Redemption of warrants for cash when the price per Class A ordinary shares equals or exceeds $18.00. Beginning once the warrants become exercisable, the Company may redeem the outstanding Public Warrants for cash:

        In whole and not in part;

        At a price of $0.01 per warrant;

        Upon not less than 30 days’ prior written notice of redemption (the “30-day redemption period”); and

        if, and only if, the last sale price of the Class A ordinary shares equals or exceeds $18.00 per share (as adjusted for share subdivisions, share dividends, reorganizations, recapitalizations and the like) for any 20 trading days within a 30 trading day period ending on the third trading day prior to the date on which the Company sends the notice of redemption to the warrant holders. The Company will not redeem the warrants as described above unless a registration statement under the Securities Act covering the Class A ordinary shares issuable upon exercise of the warrants is effective and a current prospectus relating to those Class A ordinary shares is available throughout such 30 trading day period and the 30-day redemption period.

The Private Placement Warrants contained in the Private Placement Units will be non-redeemable. The Private Placement Warrants may also be exercised for cash or on a “cashless basis.” The Private Placement Warrants will not expire except upon liquidation.
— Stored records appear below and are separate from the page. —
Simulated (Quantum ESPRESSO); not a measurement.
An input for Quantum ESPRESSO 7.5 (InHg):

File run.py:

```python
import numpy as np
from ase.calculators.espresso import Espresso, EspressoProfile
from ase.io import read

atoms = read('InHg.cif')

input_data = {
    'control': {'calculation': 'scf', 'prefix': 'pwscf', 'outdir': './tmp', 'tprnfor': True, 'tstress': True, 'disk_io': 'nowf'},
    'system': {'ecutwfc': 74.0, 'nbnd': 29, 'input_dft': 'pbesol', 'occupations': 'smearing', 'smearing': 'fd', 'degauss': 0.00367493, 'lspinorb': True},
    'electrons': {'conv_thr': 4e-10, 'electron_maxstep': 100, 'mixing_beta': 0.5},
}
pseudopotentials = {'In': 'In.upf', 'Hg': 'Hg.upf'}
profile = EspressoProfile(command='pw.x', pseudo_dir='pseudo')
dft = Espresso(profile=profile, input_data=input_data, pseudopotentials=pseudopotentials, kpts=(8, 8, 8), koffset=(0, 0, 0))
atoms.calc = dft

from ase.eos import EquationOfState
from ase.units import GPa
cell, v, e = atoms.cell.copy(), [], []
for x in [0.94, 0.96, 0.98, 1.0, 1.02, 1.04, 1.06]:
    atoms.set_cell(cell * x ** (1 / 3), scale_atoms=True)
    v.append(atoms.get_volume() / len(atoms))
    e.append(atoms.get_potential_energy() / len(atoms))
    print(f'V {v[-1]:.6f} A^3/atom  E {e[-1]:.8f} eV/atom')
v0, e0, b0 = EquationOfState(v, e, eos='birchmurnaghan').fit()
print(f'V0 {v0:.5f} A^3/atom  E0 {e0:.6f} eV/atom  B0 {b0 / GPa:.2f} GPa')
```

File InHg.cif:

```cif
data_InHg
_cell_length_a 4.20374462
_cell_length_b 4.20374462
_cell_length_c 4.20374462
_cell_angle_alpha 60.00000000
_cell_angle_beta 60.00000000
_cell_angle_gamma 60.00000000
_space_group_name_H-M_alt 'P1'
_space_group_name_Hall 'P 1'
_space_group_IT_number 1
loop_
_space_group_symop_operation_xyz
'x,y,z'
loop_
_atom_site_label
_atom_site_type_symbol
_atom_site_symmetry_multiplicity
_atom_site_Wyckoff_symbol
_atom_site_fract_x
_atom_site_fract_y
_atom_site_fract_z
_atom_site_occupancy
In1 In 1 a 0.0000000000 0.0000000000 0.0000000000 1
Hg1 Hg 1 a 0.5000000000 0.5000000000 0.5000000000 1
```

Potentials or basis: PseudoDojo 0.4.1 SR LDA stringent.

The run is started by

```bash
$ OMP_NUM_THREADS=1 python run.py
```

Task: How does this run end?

Note 7 — Shareholders’ Deficit

Preference Shares

The Company is authorized to issue 1,000,000 preference shares with a par value of $0.0001 per share with such designations, voting and other rights and preferences as may be determined from time to time by the Company’s board of directors. As of December 31, 2025, there were no preference shares issued or outstanding.

Ordinary Shares

The authorized ordinary shares of the Company include up to 200,000,000 Class A ordinary shares with a par value of $0.0001 per share and 20,000,000 Class B ordinary shares with a par value of $0.0001 per share. If the Company enters into an Initial Business Combination, it may (depending on the terms of such an Initial Business Combination) be required to increase the number of Class A ordinary shares which the Company is authorized to issue at the same time as the Company’s shareholders vote on the Initial Business Combination to the extent the Company seeks shareholder approval in connection with the Initial Business Combination. Holders of the Company’s ordinary shares are entitled to one vote for each ordinary share (except as otherwise expressed in the Company’s first amended and restated memorandum and articles of association). As of December 31, 2025, there are 660,000 Class A ordinary shares issued and outstanding, excluding 23,000,000 shares subject to possible redemption.

As of December 31, 2025, there were 7,666,667 Class B ordinary shares issued and outstanding.

Warrants

As of December 31, 2025, there were 7,886,643 Warrants outstanding, including 7,666,645 Public Warrants and 219,998 Private Placement Warrants. Each whole warrant entitles the holder thereof to purchase one whole Class A ordinary share at a price of $11.50 per share, subject to adjustment as described herein, at any time commencing on the later of (a) 30 days after the completion of an Initial Business Combination, or (b) 12 months from the closing of the Initial Public Offering, provided that the Company has an effective registration statement under the Securities Act covering the Class A ordinary shares issuable upon exercise of the warrants and a current prospectus relating to them is available (or the Company permits holders to exercise their warrants on a “cashless basis” under the circumstances specified in the warrant agreement) and such shares are registered, qualified or exempt from registration under the securities, or blue sky, laws of the state of residence of the holder. Pursuant to the warrant agreement, a warrant holder may exercise its warrants only for a whole number of Class A ordinary shares. This means that only a whole warrant may be exercised at any given time by a warrant holder.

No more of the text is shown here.